Armitstead, who has been under huge scrutiny this week after it emerged last Monday that she had been through a Court of Arbitration for Sport hearing to overturn a possible ban for missing three out of competition doping tests, insisted that she received support from her fellow professionals in the peloton during yesterday’s race.
But she admitted that she had arrived at the race “a bit of a zombie” owing to a lack of sleep in recent weeks.
“I’d be lying if I said I wasn’t looking forward to putting this behind me,” Armitstead said, “but it’s the Olympic Games and at the end of the day I’m a sports fan. I think Team GB are going to have some extraordinary performances and I hope that the nation doesn’t lose faith and they get behind the team because it’s going to be a good two weeks of sport.”
Asked whether there was anything she could do to restore her standing in the eyes of the public, many of whom felt she should not have been allowed to compete, she replied: “I have to come to terms with it. I can’t pick up the phone to everybody that doubts me and explain myself, the only thing that I can do – and the only thing that I’ve always done – is to ride my bike fast and get my head down and control the things I can control.”

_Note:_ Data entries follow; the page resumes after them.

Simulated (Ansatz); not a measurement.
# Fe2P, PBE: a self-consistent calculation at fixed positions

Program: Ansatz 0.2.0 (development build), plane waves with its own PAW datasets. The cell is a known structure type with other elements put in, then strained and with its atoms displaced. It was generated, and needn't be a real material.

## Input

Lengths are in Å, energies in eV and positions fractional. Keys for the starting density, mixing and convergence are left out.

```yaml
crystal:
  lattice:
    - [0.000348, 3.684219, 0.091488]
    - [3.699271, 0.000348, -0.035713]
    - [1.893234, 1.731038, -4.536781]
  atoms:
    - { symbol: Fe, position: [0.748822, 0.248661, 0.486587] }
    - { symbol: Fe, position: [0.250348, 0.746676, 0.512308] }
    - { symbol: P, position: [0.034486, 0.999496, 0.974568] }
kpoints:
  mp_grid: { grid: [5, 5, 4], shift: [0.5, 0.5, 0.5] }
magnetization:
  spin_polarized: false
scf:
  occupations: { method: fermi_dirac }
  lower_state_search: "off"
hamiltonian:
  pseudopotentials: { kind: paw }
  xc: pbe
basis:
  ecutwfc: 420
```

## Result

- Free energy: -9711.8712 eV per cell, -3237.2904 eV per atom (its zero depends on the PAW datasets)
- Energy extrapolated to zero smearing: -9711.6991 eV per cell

Armitstead had said before the race that she would be disappointed with anything but gold here, but given her preparations, she said she was satisfied with fifth.
“It wasn’t entirely unexpected to be honest,” she said. “I knew I was going to need a miracle to come away with the gold medal on this course.
“I felt a bit like a zombie coming into it. I haven’t had a lot of sleep these last few weeks but when I am on my bike I am doing what I know, it’s what I am in control of and my brain switches into auto-pilot mode – so there are no excuses at all.”
For the second time in two days, following the crashes suffered by leaders Vincenzo Nibali and Sergio Henao in the men’s road race, the finale was marred by a serious accident on the descent of the Vista Chinesa, this time to Van Vleuten, who had escaped solo off the front with 11km remaining.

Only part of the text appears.